How To Understand the Home Equity Rate

In the United States, the current state of consumer debt is estimated to be at $2.56 trillion (according to the Federal Reserve Board), while average savings were pegged at -0.5% in 2008. Why are so many people in a state of debt? Two major factors could be presented here: one is the deep sense of consumerism in the American system, and another factor is how debt options, particularly home equity loans, were made highly available specially during the early 2000's.

Speaking of home equity loans, here's a brief backgrounder on this. How much your home equity is depends on how much you still need to pay on your home mortgage, subtracted from your home's fair market value. To illustrate: let's say your home's fair market value (or the estimated price of your home based on such factors as its size, location, current house values, etc.) is at $500,000. So far your mortgage balance (or the money you still have to pay) is at $200,000. That means, your home equity is at $300,000.

The value of your home equity is a factor in determining how much you qualify for a home equity loan. Through some financial institutions, you may be able to borrow almost the full amount of your home equity. Typically, figures are at 75% of the appraised value of your home minus the mortgage balance. If there are other outstanding debts (such as second mortgages), these values will be subtracted as well from your home equity loan. Your home will be the collateral to this loan (meaning, the lender will take possession of your property) in case you fail to fully pay the debt in the prearranged terms. That's why home equity loans are considered to be high-risk loans, especially when viewed in comparison with credit loans, which are mostly unsecured debts. Taking out home equity loans do have some benefits, as the home equity interests you pay may be tax-deductible.

How did home equity loans come to be? A brief history of home equity loans is closely attached to the rising trends in American debts and loans. Although it has been present since the 1920's (during the Great Depression era), it began to develop as a foremost borrowing tool during the late 1970s and early 1980s. It started off with the name, "second mortgage." Due to the negative connotation of this name, however, bankers thought up the name, "home equity loans," because of its connotation of fairness and ownership.

The real boom that home equity loans experienced happened in 1986, thanks to tax law changes which promoted the replacement of consumer loans with mortgage loans, home equity loans became popular as a refinancing tool. Another aid to the popularity of home equity loans is when Merill Lynch began campaigns that educated people about the concept of taking out a loan against your home. They also wanted to negate the idea that this borrowing method was "borrowing of the last resort." Instead, they promoted the idea that taking out home equity loans is a smart choice, or a way of making your mortgage work for you. This campaign became even more aggressive especially in the boom era of the early 2000s where people were confident that there would always be money around, and when ad campaigns, such as Citigroup's "Live Richly" campaign, became ubiquitous.

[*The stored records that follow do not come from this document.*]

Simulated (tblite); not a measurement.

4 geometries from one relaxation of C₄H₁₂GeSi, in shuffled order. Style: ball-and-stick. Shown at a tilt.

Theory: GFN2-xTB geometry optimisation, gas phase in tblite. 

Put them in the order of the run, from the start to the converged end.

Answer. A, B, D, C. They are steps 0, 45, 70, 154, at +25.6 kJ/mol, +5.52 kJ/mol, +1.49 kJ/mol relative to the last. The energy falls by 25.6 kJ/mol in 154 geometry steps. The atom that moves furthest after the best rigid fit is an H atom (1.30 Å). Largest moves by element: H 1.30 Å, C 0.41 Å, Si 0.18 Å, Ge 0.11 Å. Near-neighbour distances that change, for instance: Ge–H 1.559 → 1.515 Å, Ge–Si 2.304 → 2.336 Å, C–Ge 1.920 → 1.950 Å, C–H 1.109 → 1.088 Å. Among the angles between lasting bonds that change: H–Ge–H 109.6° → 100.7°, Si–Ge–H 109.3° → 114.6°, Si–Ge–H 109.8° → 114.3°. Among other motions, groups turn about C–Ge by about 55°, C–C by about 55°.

During these times, however, and as more and more properties are being foreclosed as families cannot keep up with their payments, people have become to realize home equity loans or home equity refinance options for what they are - high risk loans which should be attempted only as last resort. However, if you do need to take out a home equity loan, make sure that you do comparison shopping among the different rates and terms available. Read up on options such as different variable rates, some with the option to lock it all in. Look for the lowest mortgage rate and the best loan mortgage terms (remember to read the fine print). Take advantage of online home equity calculators to help you determine your payments, and whether it's truly worth the risk for you.